In my opinion, a cracked receiver is an indication of a manufacturing defect, either design or materials, at any round count. In order to crack, the receiver must flex repeatedly beyond it's plastic limits. It should not. The Sportsman 58s would develop cracks at high round counts and/or heavy loads, likewise the LW20 1100s (or so I was told by Wayne Leek, though I have never personally seen one of those). Remington redesigned both of those receivers to eliminate the problem(s).
Everyone knows the MIM extractors are frowned upon. The reasons for this are that they can break, and the reason for that is that the MIM process is much more sensitive to control conditions and is therefore much more likely to produce "bad" parts than forging, but there is no economical non-destructive way to test the finished parts to separate the good from the bad. MIM doesn't produce a lot of bad parts, just several times more than forgings. No good way to test the forgings either, but in that case the process is much less likely to produce a bad part. A good MIM part should work every bit as well as a forging - if properly designed for the application, etc. There can also be problems with parts produced by forgings; material fluctuation, temperature fluctuations, etc.
In the case of 870s, if it was a design defect, they would all fail at around a certain round count. Particularly target guns where the loads are similar. They don't. So I believe the differences are caused by variations in the material or manufacturing process. And while these do lower the failure point, even the "bad" ones seem to be good for 100,000 rounds plus.

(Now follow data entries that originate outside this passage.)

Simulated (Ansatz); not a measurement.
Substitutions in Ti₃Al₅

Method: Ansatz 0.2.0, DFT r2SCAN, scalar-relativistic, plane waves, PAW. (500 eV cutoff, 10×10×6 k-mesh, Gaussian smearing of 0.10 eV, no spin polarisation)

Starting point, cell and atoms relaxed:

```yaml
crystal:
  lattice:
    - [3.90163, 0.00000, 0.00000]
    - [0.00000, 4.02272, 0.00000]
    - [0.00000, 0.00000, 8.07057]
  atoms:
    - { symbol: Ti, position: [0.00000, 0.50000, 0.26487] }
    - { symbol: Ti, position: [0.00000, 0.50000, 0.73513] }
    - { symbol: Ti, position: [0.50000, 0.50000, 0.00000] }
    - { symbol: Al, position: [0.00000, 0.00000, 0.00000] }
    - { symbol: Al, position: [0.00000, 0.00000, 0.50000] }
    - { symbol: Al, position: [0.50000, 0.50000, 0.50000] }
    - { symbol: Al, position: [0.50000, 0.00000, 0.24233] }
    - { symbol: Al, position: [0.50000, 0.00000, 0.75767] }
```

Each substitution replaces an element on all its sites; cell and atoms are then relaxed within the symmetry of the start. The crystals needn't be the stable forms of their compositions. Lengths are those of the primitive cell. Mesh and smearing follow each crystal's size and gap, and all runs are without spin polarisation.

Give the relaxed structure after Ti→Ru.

I have broken a forged extractor on an 1100, and they are the same as an 870 extractor - only one - in over 50 years and hundreds of thousands of rounds, but they must have been being pushed by the semiauto design, because Remington made them larger when they introduced the 11-87.
I have seen one cracked receiver on an 870 where the receiver was actually worn a little thinner in the area of the action bars, at reportedly over 300,000 rounds, and the crack was in the same area. I have seen another one at the top front of the ejection port at a reported 150,000 round count. I would say the second one had some type of material or manufacturing process defect that occurred during manufacture.